Caitlin Williams

Caitlin Williams (Middle East Nonviolence and Democracy - MEND): Caitlin earned a joint degree in Religious Studies and International Relations from Brown University. She worked as a research assistant at the Center for Strategic and International Studies in Washington DC. At the time of her fellowship, Caitlin was studying for a joint degree at the Arab Studies program and Georgetown Law School. After her fellowship, Caitlin wrote: “While I don’t think I did much in the way of real capacity-building at MEND, I do think I have provided much needed temporary help in the office and some real help for the Palestinians that participated in the workshops I helped to organize. The two workshops provided me with an immense amount of satisfaction and a new perspective on nonviolent resistance in Palestine.”



Heading Home

20 Aug

As I get ready to go back to the United States – running around getting last-minute presents, finishing up my work at MEND, trying to fit in time to see that historic site I missed, etc. – I’m having trouble really assessing my summer here.

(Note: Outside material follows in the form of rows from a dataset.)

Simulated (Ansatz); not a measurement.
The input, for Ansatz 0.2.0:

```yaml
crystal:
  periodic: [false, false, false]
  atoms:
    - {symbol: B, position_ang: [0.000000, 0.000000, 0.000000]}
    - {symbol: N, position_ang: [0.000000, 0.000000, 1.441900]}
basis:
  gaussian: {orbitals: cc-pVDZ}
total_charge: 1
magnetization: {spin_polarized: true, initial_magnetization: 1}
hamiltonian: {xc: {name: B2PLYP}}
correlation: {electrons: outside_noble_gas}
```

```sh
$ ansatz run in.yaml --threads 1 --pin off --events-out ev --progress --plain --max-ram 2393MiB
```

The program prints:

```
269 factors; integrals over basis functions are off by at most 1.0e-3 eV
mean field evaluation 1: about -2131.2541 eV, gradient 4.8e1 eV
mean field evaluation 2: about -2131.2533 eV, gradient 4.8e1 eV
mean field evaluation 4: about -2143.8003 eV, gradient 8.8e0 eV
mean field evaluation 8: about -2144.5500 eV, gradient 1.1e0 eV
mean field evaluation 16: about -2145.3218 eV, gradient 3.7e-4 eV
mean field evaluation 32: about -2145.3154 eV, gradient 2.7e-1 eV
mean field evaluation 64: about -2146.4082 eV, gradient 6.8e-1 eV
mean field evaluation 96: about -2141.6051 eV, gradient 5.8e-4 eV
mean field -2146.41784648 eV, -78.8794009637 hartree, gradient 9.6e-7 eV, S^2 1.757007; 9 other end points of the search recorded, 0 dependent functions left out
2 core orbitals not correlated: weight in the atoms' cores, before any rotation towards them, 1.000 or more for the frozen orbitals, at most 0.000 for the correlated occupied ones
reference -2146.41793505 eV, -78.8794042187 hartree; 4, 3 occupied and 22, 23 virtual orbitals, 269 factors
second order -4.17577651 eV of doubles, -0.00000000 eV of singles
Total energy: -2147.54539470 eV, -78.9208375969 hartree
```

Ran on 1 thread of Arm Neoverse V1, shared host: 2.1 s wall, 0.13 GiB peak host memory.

During my last few weeks here I was very disillusioned at the state of Palestinian civil society, but when I think back on the workshops I helped organize and my time in Gaza, I remember the lives that have been impacted (including my own), and a sense of hope starts to break through the maze of competing interests and disorganization. Then again, how much impact will a workshop on nonviolence of ten days really have on a person’s life if there is no follow-up or a long-term, strategic goal behind it?

I waver between believing that even very small acts will build up to make a difference, and cynicism that argues it will add up to nothing and make no difference at all.

I was sitting with a volunteer for the Christian Peacemakers Team in Hebron today, who said, “You know, you can practice all of the random acts of kindness that you want. And it may make you feel good and it may make that other person feel good, but it certainly isn’t ending the occupation.” I have to agree with her, but I don’t think that means we should stop doing random acts of kindness and stop trying to make some sort of impact on people’s lives. I cringe to think of what my life might be like without them and then I also realize that sometimes the smallest acts really do make a difference – they have in mine.

So I go back to the States knowing that I have not changed the world, but at the very least I have changed myself a bit. I also know that there are many people here working very hard to have some sort of positive impact on the situation. Sometimes it doesn’t work, but sometimes it does.